Edmonds Field before the fire of 1948
On Sunday, July 11, 1948, an enthusiastic crowd watched the Solons cap off their most successful homestand of the year against the Seattle Rainiers at Edmonds Field. The attendance at that double header brought the home attendance for the year to 167,100. They could not have known it at the time, but that would be the last game ever played at Edmonds Field as they knew it. It was speculated that as they left the ballpark, one fan unwittingly tossed a lit cigarette near the rear of the press box. It smouldered there unnoticed for several hours.

Shortly before midnight that night fire battalion chief Larry Mangan had just finished a root beer at the drug store next to the Tower Theater just up the street at Broadway and Land Park Drive. As he walked out, over his left shoulder he saw smoke billowing into the air. It was obvious where it was coming from -- Edmonds Field. He called in the alarm on his car radio, and hurried to the ballpark, where he began fighting the fire with a garden hose. At first, he thought he could beat it, but then "it began ripping and it beat me back. I couldn't lick it."

Edmonds Field Destroyed by Fire
Mangan and his fellow firefighters were unable to control the blaze. Before it was finally extinguished it had destroyed the entire wooden structure, including the grandstand, bleachers, dressing rooms and offices. Nothing was left of it except part of the covered bleachers in left field. Three houses on Riverside Boulevard also burned down with it. The loss was estimated at more than $1 million.

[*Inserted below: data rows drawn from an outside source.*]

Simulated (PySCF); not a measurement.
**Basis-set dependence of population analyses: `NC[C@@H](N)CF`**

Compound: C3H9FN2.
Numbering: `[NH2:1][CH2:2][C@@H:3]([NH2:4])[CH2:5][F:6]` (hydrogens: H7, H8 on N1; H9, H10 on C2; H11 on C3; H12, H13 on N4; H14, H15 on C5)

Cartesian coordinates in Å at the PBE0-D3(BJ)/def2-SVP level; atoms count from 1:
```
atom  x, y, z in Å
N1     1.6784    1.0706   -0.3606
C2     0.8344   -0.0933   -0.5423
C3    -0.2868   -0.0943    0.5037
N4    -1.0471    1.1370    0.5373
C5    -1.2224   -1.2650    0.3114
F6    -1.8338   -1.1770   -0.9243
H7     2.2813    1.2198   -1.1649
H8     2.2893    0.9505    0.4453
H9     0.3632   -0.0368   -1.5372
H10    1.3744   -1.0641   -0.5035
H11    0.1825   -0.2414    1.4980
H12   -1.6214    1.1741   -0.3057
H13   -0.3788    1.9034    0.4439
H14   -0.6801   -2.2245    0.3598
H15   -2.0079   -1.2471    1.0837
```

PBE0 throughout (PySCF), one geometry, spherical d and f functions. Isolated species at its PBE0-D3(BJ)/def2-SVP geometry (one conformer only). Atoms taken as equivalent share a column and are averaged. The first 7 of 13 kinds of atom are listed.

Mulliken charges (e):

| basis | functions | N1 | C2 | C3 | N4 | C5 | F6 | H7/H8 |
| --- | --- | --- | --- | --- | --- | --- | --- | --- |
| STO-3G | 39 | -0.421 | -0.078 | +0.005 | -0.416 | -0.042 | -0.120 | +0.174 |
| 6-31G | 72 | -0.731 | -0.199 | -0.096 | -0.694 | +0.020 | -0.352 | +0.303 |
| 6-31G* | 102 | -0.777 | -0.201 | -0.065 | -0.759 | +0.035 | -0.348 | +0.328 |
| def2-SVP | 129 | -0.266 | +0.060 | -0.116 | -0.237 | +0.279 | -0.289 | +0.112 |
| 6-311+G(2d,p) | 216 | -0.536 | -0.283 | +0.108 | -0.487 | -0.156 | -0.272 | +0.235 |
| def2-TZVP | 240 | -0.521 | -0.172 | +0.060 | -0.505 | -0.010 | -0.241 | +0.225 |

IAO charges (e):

The Solons played the rest of the 1948 season on the road. A new group of investors headed by Sacramento Mayor George Klump took over control of the franchise from Chicago attorney Oscar Salenger who had recently purchased 53 percent of the stock. The new owners promised to build a modern plant which would make any other city in the league envious. The low bid on the project was $229,000, plus $60,000 for painting and electrical work. Reconstruction of the ballpark began in October. Although the league agreed to help finance the rebuilding the ballpark, it was rebuilt without league assistance in time for the start of the 1949 season.

The new Edmonds Field was entirely different from the old one. The wooden structure with large roof over the grandstand and covered bleacher section in the left field corner was replaced by a gray concrete structure with no roof anywhere. The left field bleachers, lights, scoreboard and advertizing signs in the outfield had not been destroyed, so that the fans in the stands looking toward the field had some feeling of familiarity with the new facility.

Edmonds Field as rebuilt after the fire of 1948

* * * * *

Edmonds Field was the home of the Solons for another eleven years. After reporting a loss of $113,000 for the year, in 1958 the team owners announced that they were considering either selling the franchise or selling the field and leasing it back from the buyer for a period of up to two years. As in 1944, the Sacramento Chamber of Commerce sought to come to the rescue with a fund raising drive. The team finished the 1959 season in a respectable fourth place, but attendance dropped. In 1960, the team finish sixth, the franchise lost $100,000, and its assets were reduced to almost nothing.

The fund raising drive did not meet its goal, and on November 14, the shareholders voted to accept the board of directors' decision to sell the franchise. On December 15, the league bought the franchise and sold it to the owner of the Salt Lake City Bees and a Salt Lake City banker. The teams only other assets were sold to the new Hawaii team.

* * * * *

Edmonds Field demolished in 1964
Edmonds Field stood at the corner of Riverside and Broadway until it was torn down in May of 1964 to make way for a Gemco discount store. The site is now home to a Target Store, which displays pictures of the ballpark in its lobby. Dick Edmonds lies buried in the cemetery just across the street from the site of the field that once bore his name. The drugstore next to the Tower Theater is now the Tower Cafe. The Solons are now the Colorado Springs Sky Sox. The Sacramento River Cats play at new Raley Field in West Sacramento and won the Pacific Coast League pennant in 2003 and 2004 -- Sacramento's first pennants since 1942 and the first ever back-to-back.